On November 22, The Animal and Plant Health Inspection Service (APHIS) published the phytosanitary requirements Colombian producers interested in exporting mangoes to the United States must meet. The requirements are detailed in a work plan between both phytosanitary authorities: APHIS (for the U.S.) and the Colombian Agricultural Institute (ICA, for Colombia).
Mango imports will be subject to phytosanitary risk mitigation measures such as hot water treatment or phytosanitary irradiation. Nowadays, the main suppliers of mango to the U.S. are Mexico with a 57 percent share, followed by Peru (15 percent), Ecuador and Brazil (10 percent each) and Guatemala (three percent). These countries export under conditions equivalent to those authorized for Colombia.

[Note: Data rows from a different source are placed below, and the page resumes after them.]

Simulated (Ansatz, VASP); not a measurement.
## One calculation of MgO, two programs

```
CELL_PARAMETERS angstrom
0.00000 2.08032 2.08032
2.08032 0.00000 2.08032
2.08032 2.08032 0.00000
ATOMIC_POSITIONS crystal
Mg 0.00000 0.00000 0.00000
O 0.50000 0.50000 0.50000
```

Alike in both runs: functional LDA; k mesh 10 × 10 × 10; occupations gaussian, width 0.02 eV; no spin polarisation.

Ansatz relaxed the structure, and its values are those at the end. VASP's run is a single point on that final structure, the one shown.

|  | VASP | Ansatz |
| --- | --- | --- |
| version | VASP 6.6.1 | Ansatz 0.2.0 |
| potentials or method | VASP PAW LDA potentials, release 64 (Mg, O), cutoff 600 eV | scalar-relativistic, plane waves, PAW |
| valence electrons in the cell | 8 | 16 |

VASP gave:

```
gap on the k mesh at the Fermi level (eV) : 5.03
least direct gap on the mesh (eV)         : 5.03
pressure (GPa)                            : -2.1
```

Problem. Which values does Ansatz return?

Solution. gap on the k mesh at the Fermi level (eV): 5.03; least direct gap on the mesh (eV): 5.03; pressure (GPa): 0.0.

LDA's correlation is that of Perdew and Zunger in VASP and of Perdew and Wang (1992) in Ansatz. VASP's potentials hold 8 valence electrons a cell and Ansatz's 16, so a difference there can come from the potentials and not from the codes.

According to the Ministry of Agriculture and Fedemango (Colombian Mango Federation), Colombia exports US$ 2 million worth of mangoes to more than 10 countries in the world including Canada, France, the Netherlands and Belgium. There are approximately 35,000 hectares (85,000 acres) of mangoes in Colombia that have an average yield per hectare of 10 tons, estimating a national production of 350,000 tons. Cundinamarca is the department with the highest production, followed by Antioquia and Norte de Santander.
An expected decision
“This is well overdue and as the Colombian export market has grown as well as the development and commercialization of new varieties, it was expected,” says Gonzalo Garcia of mango exporter Tropi Gold. “This opens up a huge market for Colombian mangos. We have several varieties here from the baby mango to Yulima, Nam dok mai and Tommy. Mangos are one of the biggest consumed fruits in the U.S.”
The USDA notes that in the last 10 years, consumption of mangoes has grown by 63 percent, going from 2.24 to 3.65 pounds per capita. It also reports that U.S. imports 98 percent of the mango worldwide which represented around $493 million, equivalent to 549,000 tons of mango in 2020. So, a shift in Colombian supplies is to be expected. “Certainly demand of mango and consumption levels will divert a large majority of shipments to the U.S. Since mangoes are produced domestically only four months of the year in the U.S., this translates to a great demand for eight months,” says Garcia.
Among mango varieties, Colombia produces several of them including Hilacha (39 percent), Tommy (20 percent), Keitt (10 percent), Yulima (10 percent) and baby mango (five percent). In turn, Garcia says changes will be needed in Colombia mango production. “Mango farming will have to expand in Colombia to match increasing demand from the states. Most varieties are year round and we expect to see production volumes growing in the coming years to meet demand in the states,” he says.
“The announcement is an important achievement for our country and represents a great opportunity for the Colombian agricultural sector due to our capacity to harvest fresh produce throughout the year,” said Flavia Santoro, president of ProColombia, the government agency in charge of promoting Colombian exports internationally, in a press release. “The breakthrough is a result of the sanitary diplomacy strategy that has allowed various Colombian products access to the American market. This is also a reason to take advantage of the Free Trade Agreement we have in force with the United States since 2012.”